Parts of the Pacific Northwest could get nearly an inch of rain in less than an hour from an afternoon rainstorm.
Flood watches have been issued for much of the Pacific Northwest owing to the potential for flash flooding on Monday, May 15, afternoon, according to Jon Bonk, a meteorologist with the National Weather Service in Portland.
Bonk said that “very hot temperatures are contributing to an unstable atmosphere” and that “there is an unusually high amount of available moisture with the potential to produce hefty rain in an amount exceeding one inch in less than one hour.”

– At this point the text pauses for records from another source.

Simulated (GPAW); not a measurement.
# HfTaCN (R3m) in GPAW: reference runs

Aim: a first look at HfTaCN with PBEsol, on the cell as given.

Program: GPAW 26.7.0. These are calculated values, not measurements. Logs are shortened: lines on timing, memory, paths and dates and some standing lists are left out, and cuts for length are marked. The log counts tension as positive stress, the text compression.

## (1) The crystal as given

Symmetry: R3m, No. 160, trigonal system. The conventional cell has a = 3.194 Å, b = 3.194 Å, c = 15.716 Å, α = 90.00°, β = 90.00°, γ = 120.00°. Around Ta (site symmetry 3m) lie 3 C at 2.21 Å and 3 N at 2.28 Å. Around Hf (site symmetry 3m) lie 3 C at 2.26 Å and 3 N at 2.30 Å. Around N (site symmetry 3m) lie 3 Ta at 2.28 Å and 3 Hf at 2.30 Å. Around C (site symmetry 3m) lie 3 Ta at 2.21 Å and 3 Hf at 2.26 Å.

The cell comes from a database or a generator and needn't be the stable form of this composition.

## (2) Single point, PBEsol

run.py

According to Bonk, thunderstorms are developing over the Cascades right now. The rain will be caused by the storms, which may persist even after the lighting and thunder have stopped. The watch is in effect from 3 to 10 p.m. on Monday for parts of southwest Washington and areas east of the Coast Range crest to the Cascades.
The National Weather Service in Portland to tweet a “Flood Watch” for much of the Pacific Northwest from 3 to 10 p.m. PDT.-
⛈️A Flood Watch has been issued across portions of the Pacific Northwest between 3-10pm PDT today (Mon) due to concerns of flash flooding from heavy thunderstorm rain. #WAwx #ORwx
Also see Flood Watches issued outside our forecast area by @NWSSeattle @NWSMedford & @NWSPendleton https://t.co/mijClQhUQa
— NWS Portland (@NWSPortland) May 15, 2023
In a press release issued Monday, May 15, afternoon, the Oregon Department of Geology and Mineral Industries warned that “heavy rain may result in landslides in areas of steep terrain, as well as debris, flows in and near burned areas from recent wildfires.”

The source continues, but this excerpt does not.